Rolling Acres Mall, Akron, Ohio, before/after closing
Gen Z doesn’t even know a time when Amazon wasn’t the ecommerce behemoth it is today. They, and for the most part Millennials as well, can’t conceive of needing something that you would have to spend days or weeks trying to locate in actual stores around town and even then often have to settle for something else because nobody carried what you wanted. They never new a time when the entire world wasn’t your oyster, when things didn’t just show up on the front porch a day or two after it was ordered. Bezos’ business model, based on price and convenience, became the market in less than a generation.
And here we are today:
Amazon plans to open several large physical retail locations in the U.S. that will operate akin to department stores…The plan to launch large stores will mark a new expansion for the online-shopping pioneer into bricks-and-mortar retail…
Amazon executives have felt that bricks-and-mortar stores would enable better engagement with customers and provide a showcase for its devices and other products to shoppers who otherwise might not have tried them, a person familiar with the matter said.
Ironically, the first bricks and mortar retail store Amazon opened, in 2015, was a book store in Seattle.
Looks like it could be an old Borders Bookstore
The company has sought to innovate in bricks and mortar while building a network of stores that could glean insightful customer data and provide new shopping experiences. [ed. “gleaning” customer data has always been a big part of Amazon’s business plan.]

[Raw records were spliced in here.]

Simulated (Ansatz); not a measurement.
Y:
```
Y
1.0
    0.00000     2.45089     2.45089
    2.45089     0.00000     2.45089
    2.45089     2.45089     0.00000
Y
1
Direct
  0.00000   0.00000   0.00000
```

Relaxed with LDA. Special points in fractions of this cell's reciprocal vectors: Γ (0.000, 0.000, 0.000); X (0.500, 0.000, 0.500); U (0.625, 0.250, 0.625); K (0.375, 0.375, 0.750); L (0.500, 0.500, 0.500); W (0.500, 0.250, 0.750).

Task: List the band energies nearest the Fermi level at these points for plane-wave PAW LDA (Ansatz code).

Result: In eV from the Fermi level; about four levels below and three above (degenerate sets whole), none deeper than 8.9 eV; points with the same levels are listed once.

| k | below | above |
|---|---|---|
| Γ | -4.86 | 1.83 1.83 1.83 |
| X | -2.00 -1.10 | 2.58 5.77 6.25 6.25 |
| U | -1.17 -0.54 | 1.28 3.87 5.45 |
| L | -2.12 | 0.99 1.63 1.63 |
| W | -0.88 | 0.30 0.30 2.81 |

An expanded store footprint would enable Amazon to offer consumers a bevy of items they could try out in person before deciding to buy. That would be particularly beneficial in apparel, which can often be a guessing game for customers shopping online because of size and fit concerns. It would also give customers even more instant gratification than the quick shipping offered by Amazon for online purchases.
I guess you can call it what you like: instant gratification, boomerang business models, ‘everything old is new again’, plus ça change…the truth is it’s all premised on a form of predatory pricing, the illegal act of setting prices low in an attempt to eliminate the competition. It’s technically a violation of antitrust law as it makes markets more vulnerable to a monopoly”" (can you say “Amazon” - I know you can) However, like anything else involving crony-capitalists, don’t expect there to be any interest in such things at the Justice Department, they’re too busy not investigating the non-existent voter fraud in the last election. You know, the election where the guy who was going to clear the swamp of crony capitalists lost “fair and square.”
The only trouble with capitalism in America today is…we don’t have capitalism in America today.
Capitalism = Free Market; Capitalism + Government = Crony Capitalism: NOT Free Market. It’s that simple.